That is when it finally hit me. The prep phenom is now a collegiate star, and should be listed in the Heisman conversation. Marcus Lattimore is that good.
Third Down: Blowout Saturday
It had to happen eventually. After an opening two weekends of heart stopping action, we finally reached a Saturday where blowouts became the norm. Aside from South Carolina’s field goal win over Navy, or Kentucky falling to rival Louisville by a touchdown in the Governor’s cup, most SEC games this week were decided long before the final whistle.
The average margin of victory was 22 points, and several games were out of reach at the half. Both Georgia and Alabama recorded shutouts, while scoring 59 and 41 points respectively. SEC games weren’t any better, as Vanderbilt 23-point victory over Ole Miss left little in doubt, while Florida was in total control in their 10-point win over Tennessee.
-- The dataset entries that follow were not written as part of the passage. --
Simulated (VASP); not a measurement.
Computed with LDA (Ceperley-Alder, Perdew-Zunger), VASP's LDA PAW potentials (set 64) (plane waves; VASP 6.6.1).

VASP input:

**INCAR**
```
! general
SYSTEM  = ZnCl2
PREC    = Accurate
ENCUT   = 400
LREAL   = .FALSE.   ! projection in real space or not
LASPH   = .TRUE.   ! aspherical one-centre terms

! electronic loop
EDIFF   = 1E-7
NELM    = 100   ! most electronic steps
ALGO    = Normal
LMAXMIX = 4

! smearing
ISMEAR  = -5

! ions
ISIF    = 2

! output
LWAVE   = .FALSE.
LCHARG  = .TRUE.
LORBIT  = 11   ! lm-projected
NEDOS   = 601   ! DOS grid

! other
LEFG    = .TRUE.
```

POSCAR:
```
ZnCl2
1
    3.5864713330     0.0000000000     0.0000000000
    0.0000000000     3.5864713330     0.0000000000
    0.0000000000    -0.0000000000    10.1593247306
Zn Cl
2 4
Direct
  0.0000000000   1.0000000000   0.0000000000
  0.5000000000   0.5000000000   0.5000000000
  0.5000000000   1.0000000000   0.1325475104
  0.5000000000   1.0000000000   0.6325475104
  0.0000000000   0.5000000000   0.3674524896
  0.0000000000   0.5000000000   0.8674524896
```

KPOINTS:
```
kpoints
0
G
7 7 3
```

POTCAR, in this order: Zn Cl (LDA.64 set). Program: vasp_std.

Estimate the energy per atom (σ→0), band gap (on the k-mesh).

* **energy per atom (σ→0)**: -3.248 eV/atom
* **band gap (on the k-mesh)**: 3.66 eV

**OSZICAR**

Not to say there weren’t exciting games or that even during blowouts there weren’t moments on edge. But, in comparison, overall this weekend’s thrill factor didn’t match the previous two. The last second stops were replaced by the second string getting reps, as teams prepared for what appears to be a monster slate of action next week.
Again, not considering non-conference games, the SEC went 4-2. I’ll take a few easy games here and there as long as the league is winning. Sometimes it is nice to have an emotional break, seeing as how every week in the SEC provides you with a certain top 25 matchup.
I mean, look at a week from now. We have two top 10 teams meeting (Arkansas vs. Alabama), while number two LSU ventures out of conference to take on a top-20 squad in West Virginia. There is no rest for the weary. So my point is you probably should enjoy these types of weekends as an SEC fan, because your heart could use the rest.
Plays Under Review
-- I mentioned that Marcus Lattimore was the nation’s top running back. The second highest rated high school back that year? Michael Dyer of Auburn. The Tigers didn’t do so badly either.
-- Does anyone get more animated on the sidelines then Florida’s Will Muschamp? He’s in his third game as a head coach, and he is in no way pacing himself. That man coaches like his hair is on fire. I like it.
-- Don’t sleep on Alabama’s Trent Richardson as a Heisman candidate either. SEC fans are spoiled to have a league with such great ball carriers. If Alabama runs the table and is in championship discussion, you’ll see Richardson mentioned prevalently. Rightly so.
-- Fantastic atmosphere in Starkville Thursday night. I already covered it here, but I cannot emphasize how much fun we had as guests of Mississippi State University. I would happily travel there again.
-- How good is LSU’s defense? They made a Dan Mullen offense come to a complete halt, allowing just two field goals against a team that was averaging 47 points per game on the season.